Its formation, though, may well be thought less significant than another event of the same year, the abolition of the traditional examination system. More than any other institution, the examination system had held Chinese civilization together by providing the bureaucracy it recruited with its internal homogeneity and cohesion. This would not quickly wane, but the distinction between the mass of Chinese subjects and the privileged ruling class was now gone. Meanwhile, returning students from abroad, dissatisfied with what they found and no longer under the necessity of accommodating themselves to it by going through the examination procedure if they wished to enter government service, exercised a profoundly disturbing influence. They much increased the rate at which Chinese society began to be irradiated by western ideas. Together with the soldiers in a modernized army, more and more of them looked to revolution for a way ahead.
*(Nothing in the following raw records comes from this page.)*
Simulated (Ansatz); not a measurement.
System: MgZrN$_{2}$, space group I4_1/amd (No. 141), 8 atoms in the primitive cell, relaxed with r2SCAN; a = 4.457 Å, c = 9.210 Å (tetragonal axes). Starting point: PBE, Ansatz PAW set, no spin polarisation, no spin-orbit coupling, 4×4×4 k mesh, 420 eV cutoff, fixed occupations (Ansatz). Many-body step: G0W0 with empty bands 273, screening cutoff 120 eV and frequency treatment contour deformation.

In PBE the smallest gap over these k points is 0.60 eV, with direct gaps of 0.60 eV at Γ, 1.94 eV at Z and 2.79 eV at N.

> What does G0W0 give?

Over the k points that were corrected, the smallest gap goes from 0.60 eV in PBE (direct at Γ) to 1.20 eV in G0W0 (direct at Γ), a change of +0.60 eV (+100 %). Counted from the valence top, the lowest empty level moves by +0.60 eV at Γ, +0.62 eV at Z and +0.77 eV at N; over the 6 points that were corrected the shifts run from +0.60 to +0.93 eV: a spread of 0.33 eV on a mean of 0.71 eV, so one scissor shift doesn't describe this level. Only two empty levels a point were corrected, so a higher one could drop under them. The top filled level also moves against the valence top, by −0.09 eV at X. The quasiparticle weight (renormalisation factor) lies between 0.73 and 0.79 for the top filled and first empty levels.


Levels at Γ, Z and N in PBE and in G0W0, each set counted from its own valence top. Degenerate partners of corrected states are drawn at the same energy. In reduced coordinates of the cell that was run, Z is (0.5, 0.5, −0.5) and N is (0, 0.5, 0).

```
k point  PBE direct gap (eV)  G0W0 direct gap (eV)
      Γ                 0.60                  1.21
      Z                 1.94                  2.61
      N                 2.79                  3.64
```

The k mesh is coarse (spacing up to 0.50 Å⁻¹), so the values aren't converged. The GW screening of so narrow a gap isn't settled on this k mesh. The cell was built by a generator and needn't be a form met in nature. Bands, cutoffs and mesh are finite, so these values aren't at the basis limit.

There were a number of rebellions (some directed by Sun Yat-sen from Indo-China with French connivance) before the empress and her puppet emperor died on successive days in 1908. The event raised new hopes but the Manchu government continued to drag its feet over reform. On the one hand it made important concessions of principle and promoted the flow of students abroad; on the other it showed that it could not achieve a decisive break with the past or surrender any of the imperial privileges of the Manchus. Perhaps more could not have been asked for. By 1911, the situation had deteriorated badly. The gentry class showed signs of losing its cohesion: it was no longer to back the dynasty in the face of subversion as it had done in the past. Governmentally, there existed a near-stalemate of internal power, the dynasty effectively controlling only a part of China. In October a revolutionary headquarters was discovered at Hankow. There had already been revolts which had been more or less contained earlier in the year. This precipitated one which at last turned into a successful revolution. Sun Yat-sen, whose name was used by the early rebels, was in the United States at the time and was taken by surprise.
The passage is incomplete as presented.